Process Documents Using Artificial Intelligence For RPA Bots

Robotic Process Automation has helped many business professionals to automate their repetitive tasks and concentrate on the productive task. These bots work as digital workers on the application user interfaces and mimic the actions.

But, these bots used to have some limitations like it would take structured data as input for processing the tasks. But in today’s world, most of the data are in an unstructured format. Thanks to advancements in automation; now these bots use technology like OCR (Optical Character Recognition) and machine learning to extract data from the invoices, pdf, and image and store them as structured data. So that bots can process these data.

In this article, we will learn how to use these technologies and extract data using Document Understanding in UiPath.

Structure of Document Understanding and how it works

Document Understanding integrates RPA and AI to automatically process the documents. It allows us to automate the complex processes. It can be used to process documents.

Various structured documents like forms
Less structured documents like bills, invoices, receipts (including the ones with tables)
Handwriting, signatures, and checkboxes
Different file formats such as PDF, PNG, GIF, JPEG, TIFF, etc.
Skewed, rotated, unrelated, or low-resolution scanned documents

Document Understanding framework

We need to follow certain steps to extract data from these documents like

Load taxonomy - define the structure of the documents and data to be processed using the Taxonomy Manager.
Digitize document – use one of the available optical character recognition (OCR) engines to digitize the text; you can even use your own OCR
Classify document – classify the documents using different types of classifiers.
Extract document – choose the most suitable extractors according to your document type.
Validate document – Humans can check the data to confirm the extracted data or handle exceptions.
Export extracted data - send the extracted info for further usage, for example, to email, excel spreadsheet.

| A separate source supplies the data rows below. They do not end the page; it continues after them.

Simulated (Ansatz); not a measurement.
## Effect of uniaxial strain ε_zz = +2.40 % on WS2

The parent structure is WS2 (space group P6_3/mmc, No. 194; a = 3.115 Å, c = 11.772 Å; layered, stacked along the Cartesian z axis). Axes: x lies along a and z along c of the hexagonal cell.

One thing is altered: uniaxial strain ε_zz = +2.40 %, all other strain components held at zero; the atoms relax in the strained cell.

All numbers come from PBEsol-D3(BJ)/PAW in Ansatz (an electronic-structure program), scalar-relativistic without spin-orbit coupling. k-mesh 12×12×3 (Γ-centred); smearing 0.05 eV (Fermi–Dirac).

Understanding Document Processing with Example

Let’s understand how document understanding works with one example

Here, we will be using 4 documents for extracting the data from it

Scanned Invoice
Receipt Image
Pdf Document
Screwed Image

Start a new Process and name it “ExtractDataWithIntelligentOCR”

Now we need to download the intelligent OCR package as it is now available by default.

Click on Manage Package ->All Packages and search for intelligent OCR activities and install it.

We will be using the OmniPage OCR engine, so install these packages too.

We will be using Flowchart as a container, so drag one flowchart.

Now we need to define the structure of our document i.e., which fields we need to extract.

Taxonomy Manager

So click on Taxonomy Manager from the designer pane.

Create a new Group and new Category and click on “add new document type”.
Give the name of the document and click on “new field” to add the name of the field which you want to extract.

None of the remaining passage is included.